France, officially the French Republic, is a country located primarily in Western Europe. It also includes overseas regions and territories in the Americas and the Atlantic, Pacific, and Indian Oceans, giving it one of the largest discontiguous exclusive economic zones in the world. Metropolitan France shares borders with Belgium and Luxembourg to the north, Germany to the north east, Switzerland to the east, Italy and Monaco to the south east, Andorra and Spain to the south, and a maritime border with the United Kingdom to the north west. Its metropolitan area extends from the Rhine to the Atlantic Ocean and from the Mediterranean Sea to the English Channel and the North Sea. Its overseas territories include French Guiana in South America, Saint Pierre and Miquelon in the North Atlantic, the French West Indies, and many islands in Oceania and the Indian Ocean. Its eighteen integral regions (five of which are overseas) span a combined area of 643,801 km2 (248,573 sq mi) and have a total population of 68.4 million . France is a unitary semi-presidential republic with its capital in Paris, the country's largest city and main cultural and commercial centre; other major urban areas include Marseille, Lyon, Toulouse, Lille, Bordeaux, Strasbourg, Nantes, and Nice.

Metropolitan France was settled during the Iron Age by Celtic tribes known as Gauls before Rome annexed the area in 51 BC, leading to a distinct Gallo-Roman culture. In the Early Middle Ages, the Germanic Franks formed the Kingdom of Francia, which became the heartland of the Carolingian Empire. The Treaty of Verdun of 843 partitioned the empire, with West Francia evolving into the Kingdom of France. In the High Middle Ages, France was a powerful but decentralized feudal kingdom, but from the mid-14th to the mid-15th centuries, France was plunged into a dynastic conflict with England known as the Hundred Years' War. In the 16th century, the French Renaissance saw culture flourish and a French colonial empire rise. Internally, France was dominated by the conflict with the House of Habsburg and the French Wars of Religion between Catholics and Huguenots. France was successful in the Thirty Years' War and further increased its influence during the reign of Louis XIV.

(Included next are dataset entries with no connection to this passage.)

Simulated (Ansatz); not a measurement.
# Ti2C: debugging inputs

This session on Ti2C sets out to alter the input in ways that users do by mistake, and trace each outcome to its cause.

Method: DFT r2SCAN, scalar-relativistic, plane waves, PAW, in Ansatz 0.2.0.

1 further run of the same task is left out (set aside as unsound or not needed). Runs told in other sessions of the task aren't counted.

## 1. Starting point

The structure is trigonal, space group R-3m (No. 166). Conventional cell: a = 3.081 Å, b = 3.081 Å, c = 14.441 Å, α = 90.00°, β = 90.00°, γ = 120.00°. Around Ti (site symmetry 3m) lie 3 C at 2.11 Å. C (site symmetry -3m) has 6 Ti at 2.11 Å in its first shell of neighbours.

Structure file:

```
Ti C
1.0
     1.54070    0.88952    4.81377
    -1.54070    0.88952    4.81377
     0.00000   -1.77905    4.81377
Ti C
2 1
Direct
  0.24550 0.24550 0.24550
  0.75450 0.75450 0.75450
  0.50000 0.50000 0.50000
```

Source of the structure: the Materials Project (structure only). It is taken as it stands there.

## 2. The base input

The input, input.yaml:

The French Revolution of 1789 overthrew the Ancien Régime and produced the Declaration of the Rights of Man, which expresses the nation's ideals to this day. France reached its political and military zenith in the early 19th century under Napoleon Bonaparte, subjugating part of continental Europe and establishing the First French Empire. The French Revolutionary and Napoleonic Wars significantly shaped the course of European history. The collapse of the empire initiated a period of relative decline, in which France endured the Bourbon Restoration until the founding of the French Second Republic which was succeeded by the Second French Empire upon Napoleon III's takeover. His empire collapsed during the Franco-Prussian War in 1870. This led to the establishment of the Third French Republic, and subsequent decades saw a period of economic prosperity and cultural and scientific flourishing known as the Belle Époque. France was one of the major participants of World War I, from which it emerged victorious at great human and economic cost. It was among the Allied powers of World War II, but it surrendered and was occupied by the Axis in 1940. Following its liberation in 1944, the short-lived Fourth Republic was established and later dissolved in the course of the defeat in the Algerian War. The current Fifth Republic was formed in 1958 by Charles de Gaulle. Algeria and most French colonies became independent in the 1960s, with the majority retaining close economic and military ties with France.

France retains its centuries-long status as a global centre of art, science, and philosophy. It hosts the third-largest number of UNESCO World Heritage Sites and is the world's leading tourist destination, receiving over 89 million foreign visitors in 2018. France is a developed country with a high nominal per capita income globally, and its advanced economy ranks among the largest in the world. It is a great power in global affairs, being one of the five permanent members of the United Nations Security Council and an official nuclear-weapon state. France is a founding and leading member of the European Union and the eurozone, as well as a key member of the Group of Seven, North Atlantic Treaty Organization (NATO), Organisation for Economic Co-operation and Development (OECD), and Francophonie. (Full article...)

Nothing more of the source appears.